Award-winning musician Ed Sheeran is currently facing a copyright lawsuit for Marvin Gaye’s soulful hit Let’s Get It On in Manhattan federal court.

This isn’t the first time Sheeran has been taken to court over similarities with his songs, as last year he won his high court copyright case when two songwriters said he copied part of one of their songs in his 2017 single Shape of You.

The trial is now in its second week and Ed has reportedly told the courts that he would “quit music” if found guilty.

According to the Daily Mail, when Sheeran was talking to his lawyer Ilene Farkas, he said: “'If that happens, I'm done, I'm stopping.

“I find it really insulting to devote my whole life to being a performer and a songwriter and have someone diminish it.”

Why is Ed Sheeran facing a copyright lawsuit for Marvin Gaye’s Let’s Get It On?

The lawsuit has been made by the successors of the late music producer Ed Townsend, who co-wrote Let’s Get It On with Marvin Gaye in the early 1970s.

They claim that Sheeran’s song Thinking out Loud unlawfully copied the rhythm of Let’s Get It On as well as a four-chord sequence, reports NME.

The accusations also reference “striking similarities” between the two popular songs.

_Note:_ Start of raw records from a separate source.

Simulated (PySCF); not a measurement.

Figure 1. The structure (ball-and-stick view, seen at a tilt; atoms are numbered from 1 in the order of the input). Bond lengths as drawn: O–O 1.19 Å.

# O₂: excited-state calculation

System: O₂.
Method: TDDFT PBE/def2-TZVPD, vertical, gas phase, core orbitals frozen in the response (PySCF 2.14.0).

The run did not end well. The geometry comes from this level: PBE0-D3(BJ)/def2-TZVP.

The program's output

Ed Sheeran sang and played his guitar during copyright lawsuit

Earlier on in the trial, Sheeran was seen playing a few chords on the guitar in front of a jury that is deciding whether his song violates the copyrights of Gaye’s track.

His lawyer Farkas pressed him to explain how he came to write his song Thinking Out Loud a decade ago.

This is when he grabbed his guitar from behind the witness stand and explained that writing a song was second nature to him.

He sang the words “I’m singing out loud” followed by “and then words fall in” as he explained his method of creating music.